Monday, May 08, 2006

Artist of the Week (05/08/06)

When I did a studio visit with New York artist Jennifer Coates several years ago, I left with the impression that here was a sincere and ambitious young artist who had decided on a particularly difficult course for her career. The works I saw at that time would force her to carve a path through some heavy hitting painting before she'd emerge on the other side with a clearly unique voice. Years later when I saw a new painting in a group exhibition at a Chelsea gallery, I realized I had greatly underestimated her. The work had evolved into the bold confident vision of someone cooking with gas, as they say. And it's only gotten better since.
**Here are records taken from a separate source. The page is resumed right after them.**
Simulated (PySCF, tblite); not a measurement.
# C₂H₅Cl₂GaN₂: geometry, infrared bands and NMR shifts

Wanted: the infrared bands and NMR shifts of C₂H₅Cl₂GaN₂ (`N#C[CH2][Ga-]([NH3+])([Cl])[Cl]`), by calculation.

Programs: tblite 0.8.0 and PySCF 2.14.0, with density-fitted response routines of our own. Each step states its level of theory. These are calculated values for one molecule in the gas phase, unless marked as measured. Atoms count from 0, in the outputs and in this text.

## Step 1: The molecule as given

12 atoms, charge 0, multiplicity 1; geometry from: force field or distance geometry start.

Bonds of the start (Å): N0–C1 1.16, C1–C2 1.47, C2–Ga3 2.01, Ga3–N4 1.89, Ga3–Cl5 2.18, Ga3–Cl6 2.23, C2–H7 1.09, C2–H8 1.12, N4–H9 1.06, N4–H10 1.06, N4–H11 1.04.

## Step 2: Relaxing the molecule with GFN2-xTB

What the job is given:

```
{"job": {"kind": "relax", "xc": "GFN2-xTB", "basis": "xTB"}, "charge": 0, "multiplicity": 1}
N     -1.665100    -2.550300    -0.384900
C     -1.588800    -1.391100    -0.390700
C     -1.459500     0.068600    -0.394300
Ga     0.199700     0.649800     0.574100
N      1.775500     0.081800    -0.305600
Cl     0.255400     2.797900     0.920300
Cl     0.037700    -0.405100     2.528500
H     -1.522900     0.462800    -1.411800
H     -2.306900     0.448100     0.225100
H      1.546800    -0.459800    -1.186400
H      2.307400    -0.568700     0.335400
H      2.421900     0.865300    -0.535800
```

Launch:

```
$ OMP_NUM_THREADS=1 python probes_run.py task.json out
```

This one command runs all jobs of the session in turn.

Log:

Here's a description from the press release for her upcoming exhibition at
Feigen (which opens this Thursday):

Jennifer Coates' vividly colored, Symbolist-like paintings utilize the conventions of landscape as an anchor for hallucinatory visions that reference the mind and the body simultaneously. Expanses of sky or sea coalesce into pools of thought-like reflection; clouds of geometry warp into an ecstatic vortex; horizons fissure and swell like skin; and intricate vines tangle into knots of energized ganglia. Coates contrasts an atmospheric radiance with meticulous detail, iconic directness with allusive abstraction. Varied painterly approaches are positioned against each other to create a disjunctive but idealistic experience of place.
I've known Jennifer for a number of years, and she's one of my favorite pseudnonymous bloggers (no, she's not Edna, and so many people know her nom de plume, it's hardly worth describing her that way, but I'm not sure whether it's yet totally public knowledge, so...). I mention that she blogs merely to illustrate that she falls into that category of artists who are fully engaged in "the dialog" in a town where that can be somewhat masochistic for young painters.


Jennifer Coates, Creeper, 2006, Acrylic on canvas, 60" x 72" (image originally from now defunct Feigen Contemporary
website).

The following is an example of where I feel Jennifer is blazing an exhilarating trail. This piece creates for me a complex mood that's at once both mysterious and hopeful:


Jennifer Coates, Softwall, 2006, Acrylic on canvas, 72" x 60"
(image originally from now defunct Feigen Contemporary website).


As noted in the gallery press release, Jennifer is using landscape as a metaphor for the mind and body, placing loaded symbols in ominous settings in ways that touch the darker recesses of one's subconscious. Here's an installation view of a selection of drawings from a 2004 group exhibition at
Monya Rowe's gallery that serves a bit as a legend to Jennifer's vocabulary:



Isolated trees or fence posts in barren landscapes stand in for the body. The punch comes from the inclusion of bright, happy colors or senusous shapes teasing out a ray of hope from the otherwise desolate locations. This emotional dichotomy echoes the painterly one, essentially spinning the viewer around in two different directions at once, leaving us wonderously unsettled yet hungry for more. Fortunately, if you're in New York, you can see more in person starting Thursday. Here are two somewhat older pieces for the road:


Jennifer Coates, Grotto, 2005, Acrylic on canvas, 24" x 30"
(image originally from now defunct Feigen Contemporary website).


Jennifer Coates, Stump, 2004, Acrylic on canvas, 60" x 72"
(image originally from now defunct Feigen Contemporary website).


27 Comments:

Anonymous bambino said...

Love it, love it, love it.
Hopefully could afford one of them :)

5/08/2006 10:34:00 AM  
Anonymous hammy said...

beautiful work! Congratulations Jennifer!

5/08/2006 10:41:00 AM  
Anonymous mark dixon said...

Very alluring paintings - definitely worth the 'artist of the week' plug.
Cheers,
Mark

5/08/2006 10:57:00 AM  
Blogger Corny said...

Beautiful post Ed, Softwall will kill you in real life.

5/08/2006 11:41:00 AM  
Blogger sloth said...

This is an absolute must-see show. Jennifer has a huge amount of heart -- and it shows in her work. Thanks, Edward!

5/08/2006 11:42:00 AM  
Anonymous PD said...

Thank you Edward, for pointing out Jen's amazingness for those who have not discovered it yet!

Softwall, I can't wait to meet you in the real.

5/08/2006 11:47:00 AM  
Anonymous lupis said...

Edward, I'm loving your thoutfull over-view of Jennifer's work and painterly investigations. Thank you for highliting such a deserving artist. The opening is Thursday! yah!

5/08/2006 11:55:00 AM  
Blogger Uloo said...

Thanks for the skillful spotlighting, sir. I'm moved by the examples of Coates' work posted here.

5/08/2006 11:57:00 AM  
Anonymous w.w. said...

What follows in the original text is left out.